This adulation of Sevier still annoyed a few men who had ambitions of their own. Among these was Andrew Jackson, who had come to Jonesborough in 1788, just after the collapse of the State of Franklin. He was twenty-one at that time, and he is said to have entered Jonesborough riding a fine racer and leading another, with a pack of hunting dogs baying or nosing along after him. A court record dated May 12, 1788, avers that "Andrew Jackson, Esq. came into Court and produced a licence as an Attorney With A Certificate sufficiently Attested of his Taking the Oath Necessary to said office and Was admitted to Practiss as an Attorney in the County Courts." Jackson made no history in old Watauga during that year. Next year he moved to Nashville, and one year later, when the Superior Court was established (1790), he became prosecuting attorney.

The feud between Jackson and Sevier began about the time that Tennessee entered the Union. Jackson, then twenty-nine, was defeated for the post of Major General of the Militia through the influence which Sevier exercised against him, and it seems that Jackson never forgave this opposition to his ambitions. By the close of Sevier's third term, however, in 1802, when Archibald Roane became Governor, the post of Major General was again vacant.

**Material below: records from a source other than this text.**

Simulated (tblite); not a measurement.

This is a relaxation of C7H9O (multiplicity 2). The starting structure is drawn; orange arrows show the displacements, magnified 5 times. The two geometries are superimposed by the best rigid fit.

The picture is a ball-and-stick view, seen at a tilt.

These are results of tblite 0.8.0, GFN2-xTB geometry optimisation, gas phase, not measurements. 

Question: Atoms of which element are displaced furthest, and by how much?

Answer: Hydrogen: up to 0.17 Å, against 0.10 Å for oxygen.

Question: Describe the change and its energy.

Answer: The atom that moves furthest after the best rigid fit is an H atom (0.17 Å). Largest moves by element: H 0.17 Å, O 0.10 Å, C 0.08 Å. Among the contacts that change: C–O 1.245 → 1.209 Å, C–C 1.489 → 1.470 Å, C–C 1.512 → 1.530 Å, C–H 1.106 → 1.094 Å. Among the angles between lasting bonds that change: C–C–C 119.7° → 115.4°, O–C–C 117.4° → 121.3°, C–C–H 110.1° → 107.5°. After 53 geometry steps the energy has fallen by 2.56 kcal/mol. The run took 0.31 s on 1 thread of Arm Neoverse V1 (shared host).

Both Sevier and Jackson offered themselves for it, and Jackson was elected by the deciding vote of the Governor, the military vote having resulted in a tie. A strong current of influence had now set in against Sevier and involved charges against his honor.

His old enemy Tipton was still active. The basis of the charges was a file of papers from the entry-taker's office which a friend of Tipton's had laid before the Governor; with an affidavit to the effect that the papers were fraudulent. Both the Governor and Jackson believed the charges. When we consider what system or lack of system of land laws and land entries obtained in Watauga and such: primitive communities--when a patch of corn sealed a right and claims were made by notching trees with tomahawks--we may imagine that a file from the land office might appear easily enough to smirch a landholder's integrity. The scandal was, of course, used in an attempt to ruin Sevier's candidacy for a fourth term as Governor and to make certain Roane's reflection.

To this end Jackson bent all his energies but without success.

Nolichucky Jack was elected, for the fourth time, as Governor of Tennessee.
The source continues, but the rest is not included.